Aaron Mayes / UNLV Photo Services
Friday, Dec. 9, 2016 | 2 a.m.
The dedicated hordes of UNLV students who packed regents meetings to defend the campus radio station can finally breathe a sigh of relief.
KUNV 91.5-FM, headquartered in the university’s journalism school, has been spared a takeover by its larger sibling, Nevada Public Radio.
University officials have agreed to keep the student-run radio station independent for now, culminating a yearlong battle that threatened to permanently change the face of the scrappy campus outlet.
“The radio station has been part of the school of journalism for a long time,” said Joel Lieberman, interim director of the journalism school. “Pretty quickly we realized that (the public radio deal) wasn’t what we wanted to do.”
Although the station has a small contingent of professional faculty who oversee the finances and administrative overhead, KUNV's day-to-day operations are mostly handled by the 79 students who work as DJs, interns and producers.

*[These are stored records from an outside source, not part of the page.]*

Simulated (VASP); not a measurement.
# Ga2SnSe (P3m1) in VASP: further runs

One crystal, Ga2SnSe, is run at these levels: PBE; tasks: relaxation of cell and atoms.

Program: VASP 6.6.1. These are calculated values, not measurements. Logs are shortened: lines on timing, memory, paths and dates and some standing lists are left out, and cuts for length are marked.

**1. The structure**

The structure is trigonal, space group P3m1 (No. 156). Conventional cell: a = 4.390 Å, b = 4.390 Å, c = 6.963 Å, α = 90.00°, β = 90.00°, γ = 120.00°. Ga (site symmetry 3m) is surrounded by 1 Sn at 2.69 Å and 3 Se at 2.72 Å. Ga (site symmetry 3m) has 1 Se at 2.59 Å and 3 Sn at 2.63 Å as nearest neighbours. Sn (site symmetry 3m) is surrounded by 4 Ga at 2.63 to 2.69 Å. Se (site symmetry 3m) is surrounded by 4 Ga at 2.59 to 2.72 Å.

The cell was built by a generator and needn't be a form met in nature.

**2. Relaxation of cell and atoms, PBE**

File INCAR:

Prompted by concerns that the station was struggling financially, the university came to an agreement last year with Nevada Public Radio to assume control over the station’s finances and format. UNLV was to invest its $200,000 annual subsidy to the station into other educational endeavors, while NVPR said it would convert the station to serve a younger audience.
But the young people who ran the station pushed back. At a December 2015 meeting of the Board of Regents, which oversees overseeing Nevada’s public colleges and universities, students lined up to voice their opposition to the merger.
It was enough for higher education officials to halt the plan, and, at least for now, it seems to be off the table for good.
“There’s a lot of excitement now,” said Frank Mueller, general manager of KUNV. “Once it became clear [the merger was off] it allowed our team to really step back and see what things we’re doing well and what things we’re improving on.”
Now the station is looking to upgrade. Mueller said they are in the final stages of hiring a new underwriting director, and are looking to expand their intern program, which gives students a chance to gain in-depth radio experience with the possibility of being hired on thereafter.
Mueller also said the journalism school was in the process of developing two more radio-centric classes, bringing the total to three in time for next fall.
“It’s essential to have a radio component,” Lieberman said. “The most important thing is greater student integration into the radio station.”
When UNLV hosted the final presidential debate in October, radio broadcast students were among the only in local media allowed into the debate hall at Thomas & Mack Center. There they reported alongside major international outlets like CNN and Reuters.
“That’s the ultimate benefit for the university,” Mueller said. “The educational value.”